This issue provides an overview of the macroeconomic trends in Q1 2022, some policy updates and hot topic analysis.

 

china economic quarterly q1 2022

Highlights

china economic quarterly q4 2022

Here are some macro-economic highlights:

  1. Total GDP reached 27 trillion yuan with growth of 4.8% in Q1
  2. Total fixed asset investment reached 10.5 trillion yuan and increased by 9.3%
  3. Total real estate investment went up 0.7% to reach 2.8 trillion yuan
  4. PMI dropped to 49.5% in March
  5. Industrial added values grew 6.5% in Q1
  6. Total retail sales of consumer goods rose 3.3% to reach 10.8 trillion yuan in Q1
  7. Imports and exports increased by 10.7% to reach 9.4 trillion yuan
  8. PPI increased by 8.3% and CPI up 1.5% in March

Policy updates

Growth of aggregate financing to the real economy increased by 10.3% in Q1
According to People’s Bank of China (PBoC), in the first quarter, liquidity was reasonably abundant; the total financial volume increased steadily, while the comprehensive financing cost of enterprises decreased steadily. 

Fiscal revenue increased by 8.6% while fiscal spending grew by 8.3%
In Q1, fiscal revenue remained steady with 8.6% YoY growth, mainly driven by economic recovery in the first two months and the increasing industrial producer prices. Meanwhile, the national public budget expenditure went up by 8.3%. 

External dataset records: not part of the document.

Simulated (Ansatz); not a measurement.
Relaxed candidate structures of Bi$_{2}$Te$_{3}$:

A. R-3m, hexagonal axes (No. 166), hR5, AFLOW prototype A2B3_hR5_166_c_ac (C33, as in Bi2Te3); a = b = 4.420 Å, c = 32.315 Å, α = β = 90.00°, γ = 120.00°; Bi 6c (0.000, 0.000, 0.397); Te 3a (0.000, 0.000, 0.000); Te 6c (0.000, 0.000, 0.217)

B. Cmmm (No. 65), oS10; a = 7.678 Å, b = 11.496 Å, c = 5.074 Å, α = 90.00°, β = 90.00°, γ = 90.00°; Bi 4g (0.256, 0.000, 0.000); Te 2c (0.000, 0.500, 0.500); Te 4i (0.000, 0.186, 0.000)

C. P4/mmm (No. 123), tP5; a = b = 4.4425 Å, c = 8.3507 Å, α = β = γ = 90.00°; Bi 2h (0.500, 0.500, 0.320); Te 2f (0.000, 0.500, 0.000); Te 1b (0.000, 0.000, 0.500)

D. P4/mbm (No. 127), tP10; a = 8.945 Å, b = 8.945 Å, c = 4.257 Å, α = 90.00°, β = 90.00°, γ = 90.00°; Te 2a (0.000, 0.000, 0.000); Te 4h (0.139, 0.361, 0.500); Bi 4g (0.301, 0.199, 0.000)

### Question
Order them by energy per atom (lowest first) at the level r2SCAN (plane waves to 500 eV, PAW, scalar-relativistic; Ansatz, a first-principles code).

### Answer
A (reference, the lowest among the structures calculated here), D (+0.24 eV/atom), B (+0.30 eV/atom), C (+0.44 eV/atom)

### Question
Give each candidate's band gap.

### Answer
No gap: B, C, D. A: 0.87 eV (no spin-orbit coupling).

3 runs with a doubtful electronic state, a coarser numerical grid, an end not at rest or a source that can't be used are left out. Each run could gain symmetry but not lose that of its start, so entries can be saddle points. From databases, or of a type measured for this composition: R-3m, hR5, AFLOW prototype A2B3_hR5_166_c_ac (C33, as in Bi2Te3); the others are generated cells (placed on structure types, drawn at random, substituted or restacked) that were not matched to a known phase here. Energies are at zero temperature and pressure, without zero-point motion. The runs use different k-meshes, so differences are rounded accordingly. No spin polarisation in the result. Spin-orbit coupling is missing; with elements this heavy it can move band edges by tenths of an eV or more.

Hot topic analysis: Establishing an efficient, rule-based, fair and open unified market in China

At the end of March 2022, the Central Committee of the Communist Party of China (CPC) and the State Council jointly released a guideline on accelerating the construction of a unified national market. It is an important guideline aiming to comprehensively deepen the reform and opening-up of the country.

The key measures of the guideline include breaking down local protectionism and market segmentation, lifting the barriers restricting the economic cycle, and promoting the smooth flow of commodity, production factors and resources on a larger scale. The guidelines give full play to the rule of law to build a regulated, unified national market system. 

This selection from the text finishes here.